James Taylor reflects on his life and career, and his love for performing live
James Taylor has had a long and successful music career. After four-plus decades of making music, he’s recorded a string of classics including “You’ve Got A Friend,” “Fire and Rain,” and “Carolina On My Mind,” and he’s sold more than 100 million albums.
Carolina in my Mind
Taylor was inducted into the Rock and Roll Hall of Fame in 2000 and has won five Grammy awards. But 2015 marked a year of firsts for the singer-songwriter.
Taylor released his first album of original songs in more than 13 years, called “Before This World.” It debuted at number one on the Billboard charts — another first for Taylor. The album is now nominated for Best Pop Vocal Album for this year’s Grammy awards.
The Frame's John Horn talks with James Taylor about how his music affects him, growing older and how he still loves to perform live.
INTERVIEW HIGHLIGHTS
Your music has a profound and emotional effect on listeners. When writing and performing your songs, do you experience your music the way your fans do?
I think that listening to music is so close to the experience of writing it and making it. If you're a songwriter or musician, you know that it's 95% the same thing to listen to music as to make it. As a non-songwriter or non-musician, that may be hard to believe, but it really is. I think the thing that's most compelling when we're performing live with an audience is that there's this sort of shared experience and there's something that happens when you take this emotional ride. It can actually be pretty intense and I'm really strung out on that. I love that communal thing that happens at a concert.
Today Today Today
The first song on your album, "Today Today Today," sets the tone of the album. What kind of tone did you want to set for this album and what is this song trying to address?
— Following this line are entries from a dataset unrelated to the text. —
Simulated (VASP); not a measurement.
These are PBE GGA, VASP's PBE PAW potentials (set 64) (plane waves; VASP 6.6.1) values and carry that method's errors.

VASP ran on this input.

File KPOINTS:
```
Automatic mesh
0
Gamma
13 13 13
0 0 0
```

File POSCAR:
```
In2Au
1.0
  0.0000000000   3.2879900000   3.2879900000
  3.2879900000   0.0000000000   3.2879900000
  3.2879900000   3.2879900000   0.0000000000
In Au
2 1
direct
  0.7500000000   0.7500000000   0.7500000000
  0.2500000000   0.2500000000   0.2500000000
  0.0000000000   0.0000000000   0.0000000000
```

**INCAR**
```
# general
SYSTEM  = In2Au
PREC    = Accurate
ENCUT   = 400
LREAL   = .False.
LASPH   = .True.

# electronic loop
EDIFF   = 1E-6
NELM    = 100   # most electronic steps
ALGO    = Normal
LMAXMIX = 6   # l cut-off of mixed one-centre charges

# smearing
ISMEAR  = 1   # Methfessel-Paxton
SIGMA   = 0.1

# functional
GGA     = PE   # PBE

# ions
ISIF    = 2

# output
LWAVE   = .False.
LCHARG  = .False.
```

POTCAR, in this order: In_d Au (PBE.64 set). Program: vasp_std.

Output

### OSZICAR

Well, you know, sequencing an album is really important. The way the song sets up the next song and what the dynamic is, and that's really an important thing to get right. But the song, "Today Today Today," is — on the surface — about getting started and about actually recording this album — as we used to say, "cutting a side."
It is reflective in a way. It talks about starting a new project, trying to put down these songs for my audience. And I'm reminded that this is the sixteenth time I've done this. It's something I've learned to do and gotten better at over time. It is my creative process, so some of it is reflective, looking back over the entire thing.
I think one of the surprising things about getting older and being in the second half of your life is that when I was 20, I couldn't imagine that a 65-year-old was the same person at all. In my mind, they were different species, there was just no point of communication. I think that what you find out as time goes by is that you become who you are in your late teens, maybe, and maybe even sooner than that. That's the person you will be when you're 80.
It just becomes a little harder to reach down and tie your shoe laces.
[Laughs] Yeah, exactly! That's the ultimate test of your character is how you're going to age, but that song, "Today Today Today," does talk about the present moment of getting started and setting forth and, at the same time, it connects the experience with what I've been doing for a lifetime.
Watching Over Me
The song "Watching Over Me" talks about relapse. There's a lyric that says, "Thought I ought to be dead and gone," yet it's written with this upbeat melody. It's actually kind of an uplifting, feel-good song.
Well, yeah it is. That theme of recovery is so central to me and it's such an everyday part of my life that I've written a lot of recovery songs. There's one, sometimes two on every album since I sobered up 1983. It is a joyful thing, and that particular verse about the damage done is about the wreckage — about the guilt and shame that accompanies that kind of out-of-control life — which is how you know you have a problem because you've lost control of it.
I think that that's something you have to engage and hopefully get beyond, because that kind of negative baggage can really pull you down and send you back for another lap through the mud. I think it's that sort of recovery song I guess.
As people who listen to your music grow older and things around their lives change, the songs they have listened to of yours take on new meaning. It could be "Carolina In My Mind" or "Sweet Baby James." Is there a song for you that keeps finding new meaning as you grow older?
It's funny, there are some songs that I didn't really understand what they meant until I lived with them for a year or so. I know that sounds strange because, after all, I did create them and summon them up and put them down on paper. But sometimes you get the feeling that you're channeling something or that something is coming from a mysterious place that's beyond your conscious comprehension.
There's a song, "Never Die Young," that was one of these songs that just ... I woke up in the morning, sat on my stairway in a little patch of sunlight coming through the window, and the song just came out, it just presented itself. It took me a long time to really understand what the song was about. That's a song that's changed over time — listening to it and performing it, it sort of emerges what it means.
Never Die Young
James Taylor's latest album is "Before This World."